Examples of running Airflow on AWS Fargate.
We use the puckel/docker-airflow image available on Docker Hub, built from the Dockerfile at https://github.com/puckel/docker-airflow/
This guide is based on the Fargate tutorial [here] (https://docs.aws.amazon.com/AmazonECS/latest/developerguide/ECS_CLI_tutorial_fargate.html).
The sequential executor is the most basic option for an Airflow deployment, generally suitable for testing and development. (See [here] (https://github.com/puckel/docker-airflow/#usage) and [here] (https://airflow.apache.org/_modules/airflow/executors/sequential_executor.html).)

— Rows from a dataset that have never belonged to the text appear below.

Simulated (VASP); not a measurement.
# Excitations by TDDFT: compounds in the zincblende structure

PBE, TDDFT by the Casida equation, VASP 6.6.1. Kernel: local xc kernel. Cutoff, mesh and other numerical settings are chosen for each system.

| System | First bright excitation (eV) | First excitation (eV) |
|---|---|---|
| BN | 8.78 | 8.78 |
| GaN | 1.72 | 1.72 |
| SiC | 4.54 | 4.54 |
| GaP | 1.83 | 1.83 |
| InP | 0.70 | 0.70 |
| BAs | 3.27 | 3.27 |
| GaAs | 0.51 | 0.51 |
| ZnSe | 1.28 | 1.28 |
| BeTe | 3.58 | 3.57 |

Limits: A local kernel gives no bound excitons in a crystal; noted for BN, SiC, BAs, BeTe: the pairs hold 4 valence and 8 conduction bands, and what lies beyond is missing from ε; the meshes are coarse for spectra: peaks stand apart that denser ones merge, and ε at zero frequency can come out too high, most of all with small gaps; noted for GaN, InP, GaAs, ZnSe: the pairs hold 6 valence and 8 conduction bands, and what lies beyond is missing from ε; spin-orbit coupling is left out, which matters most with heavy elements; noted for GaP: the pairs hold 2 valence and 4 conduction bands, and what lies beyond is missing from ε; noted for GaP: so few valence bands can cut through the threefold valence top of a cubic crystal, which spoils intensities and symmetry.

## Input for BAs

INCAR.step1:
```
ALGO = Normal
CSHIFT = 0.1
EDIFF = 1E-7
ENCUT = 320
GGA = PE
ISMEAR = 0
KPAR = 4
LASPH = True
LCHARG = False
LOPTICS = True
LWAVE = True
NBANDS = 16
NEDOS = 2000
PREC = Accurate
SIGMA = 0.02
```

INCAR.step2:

Work through the prerequisites and Step 1 of the [tutorial]
(https://docs.aws.amazon.com/AmazonECS/latest/developerguide/ECS_CLI_tutorial_fargate.html)
to install the ECS CLI and create a task execution role. (Note that
task-execution-assume-role.json
is included in this repo.)
Next, we configure an ECS Fargate cluster
ecs-cli configure --cluster airflow --region us-west-1 --default-launch-type FARGATE --config-name airflow
and store credentials.
ecs-cli configure profile --access-key AWS_ACCESS_KEY_ID --secret-key AWS_SECRET_ACCESS_KEY --profile-name airflow
Note that the CLI has no facilities for viewing
the configuration you've stored. You can view and directly edit
the config by looking at the
text files in ~/.ecs/
.
ecs-cli up --cluster airflow --ecs-profile airflow
This will create resources (a VPC, etc.) for our cluster, but the cluster will initially be empty since we're using Fargate. Take note of the VPC and subnet ids in the command output - we'll need them shortly.
Next, we create a security group that will allow inbound internet access once we spin up the web server.
aws ec2 create-security-group --group-name "airflow-sg" --description "Airflow security group" --vpc-id "VPC_ID"
"VPC_ID"
is from the VPC created when we ran ecs-cli up
.
We've included Docker Compose and ECS parameter files in the repo.
ecs-params.yml
is borrowed from the ECS tutorial. To start the Airflow
web server, you need to edit ecs-params.yml
with the subnet and security group
ids that you got when you created the ECS cluster and security group. To start
the server, run
ecs-cli compose --project-name airflow service up --cluster-config airflow
While you wait for the server to start, you can edit the inbound rules for the Airflow security group to allow access from your browser. In the AWS console for region us-west-2, go to EC2 → security groups and select the Airflow security group; select the tab for inbound rules and edit; Add a custom TCP rule for port 8080; select "My IP" as the source and save.
Return to the terminal window where you started the web server. Once this command completes, you can check the server status by running
ecs-cli compose --project-name airflow service ps --cluster-config airflow
Keep running this command until the server health goes from "UNKNOWN" to
"HEALTHY". Copy the IP address from the output and paste it in your browser with
the port in the format IP_ADDRESS:8080
. When you hit enter, the Airflow web
interface should load.
Make sure to tear down to minimize AWS charges. Start by bringing down the the web server.
ecs-cli compose --project-name airflow service down --cluster-config airflow
Next, we bring down the cluster and delete its associated CloudFormation stack; note that as written, the tear down instructions in the ECS tutorial don't work. In fact, we encounter something of a catch-22: CloudFormation can't delete the VPC while our security group exists and we can't delete the security group while the VPC network interface is still present. To work around this, start the CloudFormation tear down
ecs-cli down --force --cluster-config airflow
and try to delete the Airflow security group from the console while you wait for the down command to complete; your delete request will succeed once CloudFormation deletes the network interface. Go back to the terminal and wait for CloudFormation to finish deleting resources. (You can also monitor cloud formation through the console.)